It had all the markings of a Washington house party: guests milling about, talk of politics and policy, a few custom cocktails and a crowd that would make a fire-code enforcer sweat.
Oh, and Senator Bernie Sanders.
Indeed, on what the campaign is calling one of the most important days of its upstart movement, Mr. Sanders came to this small apartment in southwest Washington, looked into a camera and spoke live to what his campaign said was more than 100,000 supporters nationwide.
"Enough is enough," Mr. Sanders, a Democratic presidential candidate from Vermont, told his followers, listing grievance after grievance, from income inequality to the Citizens United ruling to the minimum wage to Sandra Bland. Then he called on them to act.
The first step? A text message.
The national organizing day, which featured more than 3,500 events and house parties across the country, centered around a technological infrastructure that uses text-messaging sign-ups and a deep database of volunteers. Attendees at the house parties were asked to text a number to opt in and show interest.
A few months ago, Mr. Sanders never thought he would be speaking to this many people, telling First Draft that he would have thought that maybe 1,000 would turn out. But as he continues to draw large crowds, crowds that "continue to surprise me to this day," the campaign realized that now was the time to try and turn the interest into working volunteers.
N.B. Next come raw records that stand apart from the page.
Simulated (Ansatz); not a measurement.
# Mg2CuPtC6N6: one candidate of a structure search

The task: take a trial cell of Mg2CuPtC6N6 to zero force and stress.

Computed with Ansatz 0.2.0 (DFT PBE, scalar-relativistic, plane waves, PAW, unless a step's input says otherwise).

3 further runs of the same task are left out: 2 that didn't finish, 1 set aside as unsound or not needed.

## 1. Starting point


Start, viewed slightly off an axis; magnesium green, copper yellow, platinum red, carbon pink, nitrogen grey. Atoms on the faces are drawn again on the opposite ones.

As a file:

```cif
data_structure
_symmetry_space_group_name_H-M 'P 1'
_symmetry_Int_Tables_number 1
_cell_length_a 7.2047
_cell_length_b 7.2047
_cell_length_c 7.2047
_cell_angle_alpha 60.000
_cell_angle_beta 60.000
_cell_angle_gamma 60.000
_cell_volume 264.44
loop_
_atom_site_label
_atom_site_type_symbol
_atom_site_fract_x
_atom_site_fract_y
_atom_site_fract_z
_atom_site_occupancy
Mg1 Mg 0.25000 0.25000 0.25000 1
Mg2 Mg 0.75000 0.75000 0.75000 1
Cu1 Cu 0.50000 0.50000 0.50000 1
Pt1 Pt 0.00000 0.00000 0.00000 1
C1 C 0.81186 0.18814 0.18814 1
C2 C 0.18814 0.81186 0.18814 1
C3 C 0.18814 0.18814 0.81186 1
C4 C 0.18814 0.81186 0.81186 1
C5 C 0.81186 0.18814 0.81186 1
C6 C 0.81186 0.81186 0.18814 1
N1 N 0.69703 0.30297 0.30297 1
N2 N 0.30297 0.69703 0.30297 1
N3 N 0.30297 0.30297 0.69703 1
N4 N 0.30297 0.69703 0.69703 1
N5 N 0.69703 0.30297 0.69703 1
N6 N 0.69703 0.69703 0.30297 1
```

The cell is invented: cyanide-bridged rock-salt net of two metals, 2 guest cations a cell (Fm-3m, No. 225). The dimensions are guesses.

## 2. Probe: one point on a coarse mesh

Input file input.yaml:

So they borrowed a method from the labor movement and tried to structure the volunteer movement into a sort of campaign staff, from door knockers and phone bank callers to event organizers and even some computer programmers. "It's not an accident Larry Cohen is here," Mr. Sanders said, referring to the former president of the Communications Workers of America, whose remarks closed the broadcast.
At this particular party, Mr. Sanders drew a diverse crowd with equally diverse reasons for attending. There was Joe Kennedy, 61, who belongs to a spiritual group called the Network of Light and came clad in a Vermont tie-dye shirt and toting a wooden flute. He grabbed Mr. Sanders at the end of the party and offered to help in any way he could, as well as "get him a tie-dye."
Chara Espera, a 37-year-old living in Washington who had never before volunteered for a campaign, said she was moved by Mr. Sanders's message.
"I wish he was president when I was pregnant," she said, noting Mr. Sanders's policy on maternity leave.
The hosts, Manisha Sharma and Miguel Marcelino Herrera, were also newcomers to the political organizing game. They said that they were "religious conservatives" who follow the messages of St. Francis to help the poor and that Mr. Sanders's message resonated with them. After reading about the organizing day in a newspaper, they decided to offer to host a party, being told only a few days ago that their party would be the one Mr. Sanders attended.
The hosts prepared a few special things for their guest. First, a custom cocktail, the Bernie Paloma, which featured Vermont maple syrup. Then they presented Mr. Sanders with three gifts: a statue of the Virgen de Guadalupe, St. Francis and a poster of Gandhi. Mr. Sanders took the gifts with a big smile.
"This poster is beautiful," Mr. Sanders told Ms. Sharma. He read it aloud: "What it says is, 'First they ignore you, then they laugh at you, then they fight you, then you win.' Maybe that is what this campaign is about."